Sitting down with the Kinect and the Media Center
- Posted: Mar 16, 2012 at 6:00 AM
- 6,522 Views
There's a number of cool things with the free binary download. While there's no source to peek at, the Steve and the team at amuletdevices.com have written up a couple great blog posts that discuss their project in a fair amount of detail and depth, while at the same time talking about how they solved a commonly asked problem, using the Kinect while sitting down (or even laying down on the couch...)
For anyone struggling with using the Kinect while sitting, I've made some progress with identifying postures while sitting and laying down.

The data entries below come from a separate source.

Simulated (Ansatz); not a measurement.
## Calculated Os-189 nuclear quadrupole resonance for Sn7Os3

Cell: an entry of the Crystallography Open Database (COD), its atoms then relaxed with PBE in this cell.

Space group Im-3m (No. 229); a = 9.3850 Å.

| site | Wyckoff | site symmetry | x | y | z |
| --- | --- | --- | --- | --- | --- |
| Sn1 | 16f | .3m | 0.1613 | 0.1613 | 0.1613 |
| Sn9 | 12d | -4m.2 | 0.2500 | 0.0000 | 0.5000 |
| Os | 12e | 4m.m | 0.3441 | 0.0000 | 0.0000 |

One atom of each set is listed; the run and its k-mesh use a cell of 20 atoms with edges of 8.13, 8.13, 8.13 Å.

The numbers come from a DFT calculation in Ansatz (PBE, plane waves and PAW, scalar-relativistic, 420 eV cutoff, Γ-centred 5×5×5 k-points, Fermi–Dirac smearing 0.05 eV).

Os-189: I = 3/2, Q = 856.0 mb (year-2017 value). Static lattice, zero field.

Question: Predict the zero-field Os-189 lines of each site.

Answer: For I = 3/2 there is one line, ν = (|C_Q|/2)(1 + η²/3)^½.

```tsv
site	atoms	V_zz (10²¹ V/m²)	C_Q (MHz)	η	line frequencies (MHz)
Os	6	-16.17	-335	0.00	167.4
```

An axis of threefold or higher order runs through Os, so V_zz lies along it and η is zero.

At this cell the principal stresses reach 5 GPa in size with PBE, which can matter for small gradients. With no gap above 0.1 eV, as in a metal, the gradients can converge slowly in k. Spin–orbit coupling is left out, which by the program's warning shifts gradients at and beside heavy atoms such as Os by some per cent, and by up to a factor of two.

The skeletal recogniser often looses tracking in that situation, so instead I'm using HaarCascades from OpenCV with the Kinect depth camera. I have a blog entry with some background here
The bottom line is , it works!
There are some videos on the blog so you can see the results.
Project Download URL: http://www.amuletdevices.com/index.php/Features/kinect.html
You may have previously seen in videos, early versions of the Amulet software being used with Kinect, now the music functionality is finished and we’re ready to give it away. If it proves popular then we’ll release a paid version that will include all the other functionality currently in our “Amulet Voice Remote” product and more…
I thought I’d make a posting to the Amulet blog to explain a bit of the background behind how and why “Amulet Voice Kinect” works the way it does. (click on read more to see the rest of the post)
The design of Amulet Voice Kinect addresses two issues that can have a negative effect on the usability of speech recognition solutions.
- The first issue particularly effects speech control of media and it’s where the media you’re playing is loud enough that it swamps the user’s voice and so you lose control over the system.
- The second issue is where noise or unintended speech produces a “false positive” and so the system does something that you didn’t tell it to do.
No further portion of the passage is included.